The family of 23-year-old Lauren Smith-Fields, the Black woman who died after she was found unconscious on December 12 in her Bridgeport, Connecticut, apartment and after she had been on a date with an older white man she met on the Bumble online dating app, is suing the Bridgeport Police Departments over allegations that the department is mishandling Smith-Fields case.
As we previously reported, Smith-Fields’ brother, Lakeem Jetter, said he was told by police that no foul play was suspected in his sister’s death and that the man she was with was a “nice guy” who didn’t need to be questioned. According to the Daily Mail, that “nice guy” who didn’t need interrogating despite him likely being the last person to see Smith-Fields alive has been identified as 37-year-old Matthew LaFountain, a design engineer at Connecticut-based Times Microwave System.
LaFountain reportedly told police that at one point during their date, Smith-Fields became sick and threw up in her bathroom before the two continued drinking tequila mixed drinks—which is already gross and irresponsible for a man who’s pushing 40 to be doing with a woman just a few years out of her teens who he knew was throwing up likely from drinking too much.
According to HuffPost, LaFountain explained that away saying, “he thought it was odd, but didn’t feel it was his place to say anything as he didn’t know her that well.”
It’s also worth mentioning that Jetter told a different story regarding his sister’s state of health than what is in the police report, according to Rolling Stone.
“I haven’t texted my sister since December fourth,” Jetter said of the night of December 11th, when he called Smith-Fields to bring out his basket of clothes he was picking up. “I didn’t know that anybody was in there. She came out and she was out there for like 10-15 minutes and she walked back into the house. She looked normal. She didn’t look sick, she didn’t look tired, she didn’t look drunk. I’m her second older brother, if I would have seen her drunk I would’ve said ‘What are you doing?’…‘Why do you look like that?’”
But beyond that, Jetter said police are ignoring evidence of foul play in his sister’s death.
“The first night we saw cups there, flipped plates and the lube. The cops didn’t take any of the cups to test the liquor,” Jetter told Yahoo News. “There was a big stain of blood in the middle of her bed, with streaks going to the right side.”
Smith-Fields’ mother also told Yahoo she found a condom with semen inside her daughter’s apartment, along with a pill that the family believes may be a sedative.
The family also said Bridgeport police have been indifferent and unprofessional about the case and had even told them to stop calling the department about Smith-Fields. The attorney representing them in the lawsuit, Darnell Crosland, accused Detective Kevin Cronin of failing to notify the family about Smith-Field’s death, and he also leaned into the fact that LaFountain has not been questioned as a suspect.

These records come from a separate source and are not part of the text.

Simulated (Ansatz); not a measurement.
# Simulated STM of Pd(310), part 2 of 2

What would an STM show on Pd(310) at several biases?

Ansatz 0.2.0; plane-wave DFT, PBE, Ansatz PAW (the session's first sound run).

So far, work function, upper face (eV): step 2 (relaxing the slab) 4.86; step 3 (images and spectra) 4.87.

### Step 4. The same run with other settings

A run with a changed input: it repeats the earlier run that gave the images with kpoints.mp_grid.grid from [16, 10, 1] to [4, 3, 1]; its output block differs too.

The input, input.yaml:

“There’s a typical protocol that’s followed when you have a situation like this,” Crosland told Yahoo. “If you have a husband or wife or boyfriend or girlfriend call the police because one of them is dead, typically the person who is surviving is pivotal to the investigation. Most times they are looked at as a suspect because they were the last person with the deceased, and in this particular case, the police have been very hesitant to even call this person a ‘person of interest.’”
Crosland announced the lawsuit in a statement to NBC Connecticut. saying, “We’re filing a lawsuit here in Bridgeport to compel them to process this case, to protect this family, and to give them the equal rights they deserve under the Connecticut Constitution.”